On August 11, 1888, Peary married Josephine Diebitsch, a business school valedictorian who thought that women should be more than just mothers. Diebitsch had started working at the Smithsonian Institution when she was 19 or 20 years old, replacing her father after he became ill and filling his position as a linguist.
The newlyweds honeymooned in Atlantic City, New Jersey, then moved to Philadelphia, where Peary was assigned. Peary's mother accompanied them on their honeymoon, and she moved into their Philadelphia apartment, which caused friction between the two women. Josephine told Peary that his mother should return to live in Maine.
She often accompanied him on his northern travels, where she traveled farther north over the ice fields than any white woman had before.
She accompanied him on six of his Arctic expeditions and was considered a First Lady of the Arctic.
Josephine and Robert had two children: Marie Ahnighito Peary born in 1893, who became known as "Snow Baby", was born less than thirteen degrees from the North Pole, and a son, Robert E. Peary Jr. His daughter wrote several books, including The Red Caboose (1932) a children's book about the Arctic adventures published by William Morrow and Company. As an explorer, Peary was frequently gone for years at a time. In their first 23 years of marriage, he spent only three with his wife and family.

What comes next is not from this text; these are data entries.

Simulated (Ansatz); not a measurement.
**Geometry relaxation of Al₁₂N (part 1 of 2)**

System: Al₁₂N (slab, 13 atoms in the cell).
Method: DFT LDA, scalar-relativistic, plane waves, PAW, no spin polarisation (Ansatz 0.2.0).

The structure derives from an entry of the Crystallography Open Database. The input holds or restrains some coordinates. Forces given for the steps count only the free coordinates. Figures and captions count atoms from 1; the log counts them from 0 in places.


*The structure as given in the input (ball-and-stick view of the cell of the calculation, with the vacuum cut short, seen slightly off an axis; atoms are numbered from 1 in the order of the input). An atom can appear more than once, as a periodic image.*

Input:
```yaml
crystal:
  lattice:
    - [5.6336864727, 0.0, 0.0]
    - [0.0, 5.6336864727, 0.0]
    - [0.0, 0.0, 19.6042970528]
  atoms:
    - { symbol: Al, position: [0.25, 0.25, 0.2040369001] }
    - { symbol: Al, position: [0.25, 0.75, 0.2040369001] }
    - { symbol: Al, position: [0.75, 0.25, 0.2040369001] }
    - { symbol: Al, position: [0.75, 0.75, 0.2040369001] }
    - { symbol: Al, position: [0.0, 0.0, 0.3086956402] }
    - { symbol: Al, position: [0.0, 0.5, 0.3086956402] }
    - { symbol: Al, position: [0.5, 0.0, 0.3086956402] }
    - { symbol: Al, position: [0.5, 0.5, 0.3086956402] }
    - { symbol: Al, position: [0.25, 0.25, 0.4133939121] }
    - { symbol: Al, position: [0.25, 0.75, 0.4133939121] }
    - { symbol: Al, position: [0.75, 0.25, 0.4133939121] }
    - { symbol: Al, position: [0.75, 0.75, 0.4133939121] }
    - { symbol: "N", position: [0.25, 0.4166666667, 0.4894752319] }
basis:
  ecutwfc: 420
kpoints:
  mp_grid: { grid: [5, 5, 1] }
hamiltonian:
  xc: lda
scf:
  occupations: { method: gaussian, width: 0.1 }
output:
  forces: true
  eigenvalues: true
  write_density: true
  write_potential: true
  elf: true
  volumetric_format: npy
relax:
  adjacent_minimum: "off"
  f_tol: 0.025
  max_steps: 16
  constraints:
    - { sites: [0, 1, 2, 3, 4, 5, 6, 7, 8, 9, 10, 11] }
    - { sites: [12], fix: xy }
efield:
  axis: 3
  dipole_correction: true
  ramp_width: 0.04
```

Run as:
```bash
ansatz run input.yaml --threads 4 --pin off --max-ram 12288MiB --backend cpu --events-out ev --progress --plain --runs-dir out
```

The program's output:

Peary and his aide, Henson, both had relationships with Inuit women outside of marriage and fathered children with them. Peary appears to have started a relationship with Aleqasina (Alakahsingwah) when she was about 14 years old. They had at least two children, including a son called Kaala, Karree, or Kali.
In 1914, the Pearys bought the house at 1831 Wyoming Avenue NW in the Adams Morgan neighborhood of Washington, D.C. Robert Peary began renovating the house in 1920, shortly before his death, after which the renovation was taken over by Josephine. Josephine sold the house in 1927, receiving a $12,000 promissory note.